In the year of my Dad’s 60th birthday my Mum had decided that what she really wanted to get him for his birthday present was a painting done specifically for him by his daughter, whom as he is my dad thought I was the most talented artist in the world ever and also had complete faith in my studies leading me into a world where I would be famous and my paintings famous and worth a fortune… I laugh. Ha de har har. But it was nice to have my work thought of like this and so my mum approached me and asked if I could paint a painting for him based on his favourite passage from the bible.
Here is the passage, it is Joshua 24:15:
15And if it seem evil unto you to serve the LORD, choose you this day whom ye will serve; whether the gods which your fathers served that were on the other side of the flood, or the gods of the Amorites, in whose land ye dwell: but as for me and my house, we will serve the LORD.
Anyway, being that I love my father very much and my mother too, and being that I love painting very much also, and being that it would give me the opportunity to work on a personal piece of art and give me experience in fulfilling commisioned work I took up the challenge.

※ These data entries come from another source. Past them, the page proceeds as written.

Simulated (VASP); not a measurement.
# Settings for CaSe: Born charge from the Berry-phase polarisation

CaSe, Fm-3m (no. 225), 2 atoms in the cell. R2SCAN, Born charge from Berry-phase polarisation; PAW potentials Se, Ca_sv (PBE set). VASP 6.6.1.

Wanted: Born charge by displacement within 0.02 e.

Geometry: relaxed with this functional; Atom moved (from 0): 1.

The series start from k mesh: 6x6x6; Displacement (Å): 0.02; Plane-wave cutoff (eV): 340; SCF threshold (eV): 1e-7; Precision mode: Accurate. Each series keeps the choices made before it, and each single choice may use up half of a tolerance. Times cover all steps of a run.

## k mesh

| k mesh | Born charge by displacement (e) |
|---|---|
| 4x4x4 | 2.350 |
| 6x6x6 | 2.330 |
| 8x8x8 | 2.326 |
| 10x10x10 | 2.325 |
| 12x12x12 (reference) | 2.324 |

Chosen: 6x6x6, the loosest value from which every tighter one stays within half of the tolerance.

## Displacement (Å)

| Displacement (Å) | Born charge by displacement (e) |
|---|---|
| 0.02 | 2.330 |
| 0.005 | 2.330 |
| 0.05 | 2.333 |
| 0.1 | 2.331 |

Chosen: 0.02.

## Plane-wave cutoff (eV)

Now it was actually really scary for me because this work was for my parents and had the potential to expose to them my changing beliefs. And believe me at that time my beliefs were changing, or perhaps not changing so much as developing, and getting tested, trialled, and becoming faiths that I had come to rather than what I assumed to know.
I had just come out of a difficult relationship whereby I ended up doing things I never thought I would ever do, and went through things I could never have imagined I would have to do, and I had left home and the safety net of the reach of my parents too. I had found some form of freedom and I was exploring what that freedom meant to me.
This particular passage is actually very revealing for me at that time and I took the passage as having the potential to expose my lack of innocence to my parents for the first time and to have the potential to reveal myself. While I wanted to unabashedly use this art work to display myself, I also wanted to use it in a more objective way, showing the meaning of the statement and how difficult what it is asking you can be.
The image of the girl (although my dad tells me that it is me) is actually taken from a famous photograph (I can’t think what the name of the photo is right now but it is in a book called photography now) of a girl in a field, carrying flowers, she has removed the hat from her head and carries it in a symbol of her innocence and naiivity being removed and her ability to see clearly and make decisions for herself; basically indicating her movement from child to adult who can think and decide for themselves based on their found and gathered knowledge of the world.
The house that she moves away from is a doll’s house representing my parent’s house. The house of shelter, protection, and a created reality. And the crosses speak of the body and blood of christ and of what is expected or “known” to be true through childhood. Something that has been told to you from day dot and accepted easily by yourself as fact. I wanted them to be large and framing because the “knowledge” you gorw up with I think you take with you throughout your life, you are always affected by it even if you move in a new direction from it. You only need to listen to people stating their points of view to hear them say “well actually I KNOW, because I grew up with this other thing, and I made the choice away from that because I know what it means to have that thing I don’t want anymore.” You know what I’m talking about. It also shows something solid, something unwavering, that “Me and MY house will serve the lord” (even if you won’t) that point you can always return to. And the extended arm of the red cross shows the girls life line, and this previously held belief running through her life.
The flowers, well they are percieved innocence of children (isn’t it true that we are all born sinners?) but it is also the innocence that we carry even when we no longer feel or are seen as innocent any longer (we all are! I like to have something hopeful or positive in my work, I don’t like things being all doom and gloom.) The jesus line drawings the girl moves towards are representative of searching, of trying out new things, testing new ideas, of the exploration of finding what you believe. But for me, they are also false idols. It’s that confusing environment of trying to find what is true, what is real. The dolls house doesn’t seem real, but again the idols themselves are not real either. Where is the truth?! The question of belief is not straight forward, it is not easy to come by.
Above the girls’ head (though this photo isn’t great) there are birds circling and attacking. These are thoughts, ideas, and other people forcing their opinions. It;s that questioning, that circling of mind, the inability to make a solid decision. The attaack of potentially evil thoughts, and making your way through these. They are hard to see also because spotting these thoughts that are inconsistent with how you see life are hard to spot.
Phew. Nearly there.
The smudgy light bits are the innate sense of what is right that EVERYONE holds. Even if they don’t think they do. everyone is born with a conscience and I believe this comes from the soul that communicates directly with god or some other spiritual force and which guides, protects, and leads you.
And last the girl looks directly to the viewer in challenge. It is her saying “you know what?! I am ready! I am searching. You can’t lead me where I don’t want to go.” it is her strength, and her challnge to you to find your way too.
Ultimately Dad loved this painting. It is oil on canvas and is just over a meter by a meter. He has it in his living room.